Major injuries are a bit harder to handle, as they can slow or stop the pace of the story. Do they need time to recover? Where? What do the rest of the characters do in the meantime? In Stephen Donaldson’s Covenant series, he was injured quite often, and each time the healing was a revelation in terms of plot, problems, or the use of magic in the Land. Quite often an injury became a sacrifice for the greater good. The old healer in the forest died treating his poison and broken ankle. With the giants, Pitchwife caused the death of his wife’s father as he saved the ship. Horror in death was tempered with the joy of sacrifice life for the rest of the ship. With a healthy dose of survivor guilt.
Injuries can be a way to show character. In an action adventure, injuries are expected as part of the plot, yet can become quite unrealistic. Many action movies have stepped way past the realism line, with a face punch going from one to dozens and they are still upright. Normal people can’t relate to that, and it becomes entirely unrealistic superhero stuff. There is little chance to show how being hurt affects the characters as they shake it off, maybe bleeding a bit for show. They become plastic figures and lack depth.

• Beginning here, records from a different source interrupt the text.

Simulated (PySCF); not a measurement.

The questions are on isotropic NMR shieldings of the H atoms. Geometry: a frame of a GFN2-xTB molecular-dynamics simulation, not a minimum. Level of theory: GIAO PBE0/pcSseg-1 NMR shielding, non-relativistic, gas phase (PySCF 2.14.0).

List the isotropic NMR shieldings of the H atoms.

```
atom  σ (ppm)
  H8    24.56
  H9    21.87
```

The best movie for a real treatment of injuries in the Die Hard series. We can flinch along with John McClane as he runs barefoot on glass, and later we see the horrifying glass extraction. There is a is a nice bit of foreshadowing in the action starting so fast he can’t pause to put on shoes, and then the dead bad guy is the wrong shoe size. We know lack of shoes will mean something nasty. He also looks wrecked by the movie end and gets in an ambulance. We can sympathise, but also that he is so tough he presses on in pain to be the man that is a hero.
The reaction to an injury is all interesting. How do the others react, or are they facing it alone? Do people panic, or start tearing off their shirt for a bandage? Reacting in a competent way makes any further hard choices more believable. The flip side is someone panics. They may go into shock or faint at the sight of blood. If this is the beginning of a novel, then there is a good chance to show character growth. Alternatively, the character may be a weak part of the team and get killed by panicking at danger, or possibly redeem a villain with an unexpected sacrifice. In Stranded by Theresa Shaver, the teenagers were stranded at Disneyland by a grid down EMP. One character progresses from a makeup obsessed girl to one that kills her rapist and eventually is a complete badass by series end. Another starts as popular and successful sports star, and once this is stripped away, revealed as an incompetent panicker and dies.
So it is well worthwhile exploring the role of injury in a novel. Everyone is affected, including the reader. How the author exploits that can turn a novel from entertaining to gut wrenching realism, which is remembered long after a superhero is forgotten.